Scio Systems' largest customer, the United States Postal Service®, has relied on the company's flagship mail-sorting system for more than a decade to accurately process and distribute parcels nationwide.
![]() For over ten years, the USPS has counted on Scio Systems and LynxOS® to efficiently sort the country's mail. |
United States Postal Service (USPS) bulk-mail centers (BMCs) are highly mechanized mail-processing plants that comprise the national bulk-mail system. These facilities distribute parcel post, media mail, standard mail, and periodicals in bulk form.
Scio Systems' fixed mechanization process control system (FMPCS) is a unique computer hardware-software system that controls USPS sack, parcel, and large parcel sorting machines; timeshare conveyor systems; container-routing (towline) systems; and specialized induction systems. FMPCS computers communicate with each other over an Ethernet local-area network using TCP/IP-based communication protocols. Currently, 21 BMCs operate in the United States, and each contains at least six FMPCS-controlled sorters. FMPCS also runs at 35 processing and distribution centers, eight airport mail centers, four international service facilities, and at the USPS National Center for Employee Development.
A typical FMPCS-controlled primary parcel sorter at a USPS BMC is a carrousel tilt-tray sorter approximately 1,600 feet long and containing 120 chutes that feed conveyor belts leading to truck docks, slides, or other sorters. A sorter may include roughly 700 trays, and each tray can carry a parcel. Equipped with wheels, the tray assemblies connect to one another to form a chain that moves along a track at about 360 feet/minute, driven by either a bullwheel (a very large toothed wheel) or by linear induction motors. FMPCS software 'knows' the content of every tray and the chute at which the tray should be tripped, and monitors sorter motion using various kinds of encoders. When a tray is aligned with the proper chute, FMPCS software raises a pneumatic tipper arm that tips the tray sideways as it passes by, causing the parcel to slide off the tray and down the chute.

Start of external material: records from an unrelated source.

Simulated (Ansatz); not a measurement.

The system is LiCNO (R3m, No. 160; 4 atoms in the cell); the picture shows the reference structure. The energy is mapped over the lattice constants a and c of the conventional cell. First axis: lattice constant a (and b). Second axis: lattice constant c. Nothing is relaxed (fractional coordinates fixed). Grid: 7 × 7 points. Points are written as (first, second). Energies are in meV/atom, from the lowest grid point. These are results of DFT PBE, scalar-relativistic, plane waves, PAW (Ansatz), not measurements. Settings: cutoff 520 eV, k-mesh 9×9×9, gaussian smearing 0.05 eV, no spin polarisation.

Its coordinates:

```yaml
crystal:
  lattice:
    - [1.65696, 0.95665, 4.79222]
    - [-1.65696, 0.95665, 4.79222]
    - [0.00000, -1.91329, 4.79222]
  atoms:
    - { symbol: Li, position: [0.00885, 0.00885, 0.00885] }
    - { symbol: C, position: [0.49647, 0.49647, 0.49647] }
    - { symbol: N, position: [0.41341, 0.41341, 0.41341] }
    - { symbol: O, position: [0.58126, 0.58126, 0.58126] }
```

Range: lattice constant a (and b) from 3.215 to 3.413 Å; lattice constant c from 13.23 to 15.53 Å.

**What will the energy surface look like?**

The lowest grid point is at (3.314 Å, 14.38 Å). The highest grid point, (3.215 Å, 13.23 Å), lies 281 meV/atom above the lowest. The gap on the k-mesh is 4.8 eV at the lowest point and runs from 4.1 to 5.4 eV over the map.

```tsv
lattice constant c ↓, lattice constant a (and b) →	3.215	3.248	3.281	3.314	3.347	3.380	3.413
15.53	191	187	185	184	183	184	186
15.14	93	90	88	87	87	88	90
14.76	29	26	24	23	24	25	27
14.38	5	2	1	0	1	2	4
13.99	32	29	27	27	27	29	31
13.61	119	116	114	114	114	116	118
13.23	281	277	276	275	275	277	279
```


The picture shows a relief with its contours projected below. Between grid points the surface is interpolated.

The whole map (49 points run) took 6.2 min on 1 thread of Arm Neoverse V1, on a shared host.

FMPCS software also controls belt-type sorters, which consist of both a long conveyor belt with pushers or paddles that divert a parcel off of the belt and into a chute, as well as shoe-type sorters designed to handle large or odd-shaped loads. At BMCs, FMPCS software also controls a 'towveyor' system that transports wheeled containers around the facility, taking empty containers to container loaders on the sorters, and full containers to truck docks.
FMPCS computers communicate with a variety of induction equipment, from manual keying stations to automatic parcel singulation and scanning equipment. Because of the generality and configurability inherent in FMPCS software, the same software can run at all FMPCS-supported sites. "As equipment configurations change over time, USPS personnel can simply change the configuration files," said John Dryden, president of Scio Systems. "A less flexible control system would require either recoding or a site visit by a controls vendor. FMPCS requires neither."
| "As we work to enhance our software, we certainly don't want to be distracted by operating system issues." |
The company's initial involvement with the USPS involved porting a sorter-control system from a proprietary mini-computer platform to a desktop PC. "We went looking for a UNIX®-compatible real-time operating system and found LynxOS," said Dryden.
Scio Systems originally selected LynxOS for its guaranteed real-time determinism and POSIX® compliance. "We chose LynxOS for our initial sorter controller port and stuck with it as the capabilities of FMPCS expanded because LynxOS has proven to be reliable and stable. We also like its small footprint. While many operating systems require increasingly more hard drive space and memory with each release, LynxOS and our application still fit on seven diskettes, or a tiny portion of a CD, and run comfortably in 32 MB of RAM."
LynuxWorks' LynxOS real-time operating system (RTOS) blends performance, reliability, and scalability with patented technology for real-time event handling, and provides complete UNIX compatibility. It also meets strict POSIX conformance tests, making its application interfaces compatible with Linux. With a fully preemptable kernel featuring fast, deterministic context switching, LynxOS matched Scio Systems' requirements.
Powered by LynxOS, Scio Systems' mail-sorting system is installed in every USPS BMC in the country. Mail volume at a typical BMC is so large that many USPS sorters run around the clock. "For an application like FMPCS, we must know that sorter-control tasks will run when scheduled every single time, no matter what other activities are going on," said Dryden. "LynxOS provides the level of determinism and reliability that we need."
For over ten years, the USPS has counted on Scio Systems and LynxOS to efficiently sort the country's mail. "FMPCS-based sorter controllers run dependably with little or no operator attention. We see no compelling reason to change RTOSs. LynxOS is reliable and stable," said Dryden. "As we work to enhance our software, we certainly don't want to be distracted by operating system issues."